China's Long March Up the Olympic Medal Table

China's sporting dragon roared through the Sydney Olympics with a glut of gold medals, world records - and not the merest whiff of a drug scandal.

A glittering record haul of 28 gold, 16 silver and 15 bronze medals swept the Chinese into third place in the overall medal table, their best finish in Olympic history.

"Our athletes showed China is a sports-loving country at the Sydney Olympics. We had hoped for 15 or 16 medals but we never dreamed of this," said China official Li Furong.

"It is a great achievement and all our athletes should feel proud," he added.

Importantly for Beijing's 2008 Olympic bid, China's athletes also left Sydney untainted by any of the drug scandals which dogged the 16-day sports extravaganza.

China's gold medal rush was due in part by the introduction of women's weightlifting in the Olympics for the first time.

All four of China's women lifters struck gold, Ding Meiyuan earning the accolade of "strongest woman in the world" with her victory in the super-heavyweight class.

China's gold tally would almost certainly have been higher had more of their lifters been allowed to compete in the games.

Olympic rules restricted the number of lifters for each country to four, forcing China to leave behind several world champions and record holders.

In racquet sports - tennis aside - China reigned supreme, greedily snapping up every gold on offer in the men's and women's table tennis and bagging four out of five golds in badminton.

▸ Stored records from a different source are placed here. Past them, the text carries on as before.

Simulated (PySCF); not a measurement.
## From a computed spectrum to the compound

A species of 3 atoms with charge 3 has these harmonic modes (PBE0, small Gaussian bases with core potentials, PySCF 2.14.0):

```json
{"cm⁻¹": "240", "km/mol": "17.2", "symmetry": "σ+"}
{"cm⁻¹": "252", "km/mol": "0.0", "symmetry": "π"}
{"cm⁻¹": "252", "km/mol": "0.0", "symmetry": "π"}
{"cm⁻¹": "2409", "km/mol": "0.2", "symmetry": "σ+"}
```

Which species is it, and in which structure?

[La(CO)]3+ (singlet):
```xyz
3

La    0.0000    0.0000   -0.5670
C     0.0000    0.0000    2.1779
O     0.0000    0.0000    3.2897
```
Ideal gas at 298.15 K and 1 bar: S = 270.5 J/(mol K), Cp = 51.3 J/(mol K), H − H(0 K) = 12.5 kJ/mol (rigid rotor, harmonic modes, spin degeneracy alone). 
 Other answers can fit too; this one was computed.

"China has shown we have the players and the talent to be a force in badminton for many years," China's badminton coach Li Yongbo said, in an ominous warning to their rivals.

China had plenty of joy in the diving pool, golden girl Fu Mingxia the star with a brilliant fourth gold medal in the springboard event.

Fu's "fab-four" from Barcelona, Atlanta and Sydney equalled the record for the most number of diving medals achieved at the games.

"It has been a very good Olympics for me and for China. I'm really happy that our country has done so well," Fu said.

The Sydney Olympics also saw China's long wait for a team gold come to an end when their men took top prize in the gymnastics. Other golds came in judo and shooting.

But while China celebrated, Hong Kong left Sydney empty-handed.

Their sole medal hope - 1996 windsurfing gold medallist Lee Lai-shan - bombed out in her attempt to recapture her title.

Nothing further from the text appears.